Written by Taylor J. Swift
At the start of the 118th Congress, the House of Representatives will adopt new procedural rules that govern nearly every aspect of how it conducts business. In preparation, the House Rules Committee held its Member Day hearing (announcement, video) on Tuesday, November 28, 2022, to provide members of the House an opportunity to propose new Rules changes for the 118th Congress.
Members made several laudable recommendations during the proceeding:
- Rep. Davidson’s proposal to grant one staffer from each House office the ability to apply for TS/SCI clearance.
- Rep. Timmon’s recommendation to fix committee scheduling by creating an online portal for committee chairs to pick and choose hearing and markup times to help reduce scheduling conflicts.
- Rep. Griffith’s idea to have proportional representation on committees.
- Rep. Joyce’s proposal to establish a bipartisan ethics task force to study ethics rules and regulations.
- Del. Radewagen’s support for keeping the rule to allow delegates and resident commissioners to vote in the committee as a whole.

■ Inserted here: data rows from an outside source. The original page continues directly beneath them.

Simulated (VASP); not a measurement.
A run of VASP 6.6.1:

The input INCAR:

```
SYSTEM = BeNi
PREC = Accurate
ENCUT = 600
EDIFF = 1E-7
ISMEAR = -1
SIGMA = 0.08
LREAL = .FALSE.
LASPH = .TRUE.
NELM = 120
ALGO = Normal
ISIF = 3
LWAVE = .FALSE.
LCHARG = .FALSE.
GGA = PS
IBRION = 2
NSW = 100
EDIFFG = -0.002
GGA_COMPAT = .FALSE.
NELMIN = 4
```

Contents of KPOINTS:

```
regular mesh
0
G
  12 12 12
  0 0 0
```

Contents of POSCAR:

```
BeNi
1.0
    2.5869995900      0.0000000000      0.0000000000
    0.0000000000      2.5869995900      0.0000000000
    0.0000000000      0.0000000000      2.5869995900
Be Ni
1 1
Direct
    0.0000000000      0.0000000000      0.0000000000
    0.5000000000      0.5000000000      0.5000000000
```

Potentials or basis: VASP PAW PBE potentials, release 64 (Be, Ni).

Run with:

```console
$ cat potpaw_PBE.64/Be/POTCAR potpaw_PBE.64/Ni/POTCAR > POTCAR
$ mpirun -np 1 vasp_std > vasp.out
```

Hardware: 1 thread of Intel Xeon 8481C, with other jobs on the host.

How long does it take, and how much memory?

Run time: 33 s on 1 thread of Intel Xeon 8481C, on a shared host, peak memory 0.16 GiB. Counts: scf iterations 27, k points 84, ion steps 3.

At the end of the Member Day hearing, multiple members, including Chair McGovern, urged the 118th House Rules to retain the ability for remote committee proceedings, a proposal we support. Reps. Jackson Lee and Grijalva submitted statements for the record supporting remote committee proceedings while Chair McGovern said he has heard from many members that remote committee proceedings have been helpful in obtaining witness testimony without the worry of travel or cost of the taxpayer.
Demand Progress and the Lincoln Network issued our own bipartisan recommendations package on what Rules should be updated in the 118th Congress in anticipation of this hearing.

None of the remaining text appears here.